The Programme Manager of an IFC supported initiative dubbed ‘Efficient Securities Markets Institutional Development (ESMID) Evans Osano explained that the funds would go towards streamlining the legal and regulatory framework and ensure the development of a well-functioning securities market.
“The IFC is looking to do a local currency bond issue in Kenya and that has received the regulatory approvals. The amount will be used to finance the (local currency) pipeline,” Osano added.
A local currency bonds market would not only enable the country to attract more Foreign Direct Investments but also instil confidence in the local capital markets.
Kenya has a relatively well developed bonds market through which some Sh82 billion worth of infrastructure bonds have been raised since 2009.
At the end of 2010 for example, the bond turnover as a percentage of the Gross Domestic Product (GDP) increased to 17 percent up from a turnover of five percent in 2009, making Kenya the second biggest bond market in Africa in terms of turnover.
Despite its vibrancy, however, the market is largely dominated by government securities, which accounts for 90 percent of all bonds issued.
While the corporate bond segment has grown with companies such as KenGen, Safaricom and Housing Finance coming into the market, corporates participation is still very low.

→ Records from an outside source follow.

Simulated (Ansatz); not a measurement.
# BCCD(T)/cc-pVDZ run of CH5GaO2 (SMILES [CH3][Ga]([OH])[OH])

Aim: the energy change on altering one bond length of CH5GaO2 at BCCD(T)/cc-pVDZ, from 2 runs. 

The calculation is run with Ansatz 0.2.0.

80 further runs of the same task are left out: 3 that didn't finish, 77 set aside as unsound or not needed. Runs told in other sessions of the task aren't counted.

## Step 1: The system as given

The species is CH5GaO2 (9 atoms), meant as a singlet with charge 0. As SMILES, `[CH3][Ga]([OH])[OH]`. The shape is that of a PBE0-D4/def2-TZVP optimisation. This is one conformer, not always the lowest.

The government, through the Capital Markets Authority (CMA), the Finance Ministry and other stakeholders are undertaking initiatives and reforms to ensure efficient markets that will encourage the private sector to harness the local capital.
Such measures include the development of an Over The Counter (OTC) trading platform that portends a less stringent regulatory and transparent framework. Others reforms in the pipeline include the Automated Trading System, Primary Dealers and Market Makers, government bond index and the demutualisation of the securities exchange.
“We have had a lot of gains but obviously there is a lot of scope and based on that, we did convene a bond steering committee with the objective of ensuring that the bond reforms are on going,” CMA Chief Executive Officer Stella Kilonzo said.
To ensure that the market is all inclusive, the government is also mulling the development of a system that will allow retail investors to purchase Treasury Bills and Bonds through their mobile phones.
These programmes notwithstanding, the secondary market has suffered a backlash following the current market conditions characterised by soaring inflation and a steep rise in interest rates.
This has resulted in some potential bond issuers putting on hold their plans to come to the market and thus a reduction in the uptake of these securities.
However, as the government moves to stabilise the macroeconomic environment, there’s optimism that the situation will improve, with the various firms that are considering tapping into the market getting the conviction to do so.
And in an effort to ‘diversify the risks’, the players have learnt that such efforts should not be confined to the country alone but should be extended across the East African region.
“At the East African Securities Regulators Authority, we recently approved regional bond guidelines to facilitate the issuance of bonds within the East African space. From the Kenyan side, we are in the process of having those gazetted,” Kilonzo disclosed.
This development stems from the realisation that the region needs to coordinate the implementation of monetary, fiscal and debt policies in order to benefit from economies of scale.
“Many of the African economies are small with shallow capital markets. It is for this reason that the efforts being taken through the assistance of ESMID (also funded partially by the Swedish International Development Cooperation Agency) to integrate the securities markets is in the right direction,” concurred Finance Permanent Joseph Kinyua through his Director of Debt Management John Murugu.
Such integration is particularly crucial at a time when the global economy is faced with uncertainty and thus gives credence to the importance of the bond market as having the ability to absorb volatility, give governments a tool to reduce the impact of the economic crisis as well as one that has the potential to improve a country’s monetary stability.
In addition, the need for bonds in financing infrastructure development in East Africa and other emerging markets cannot be gained.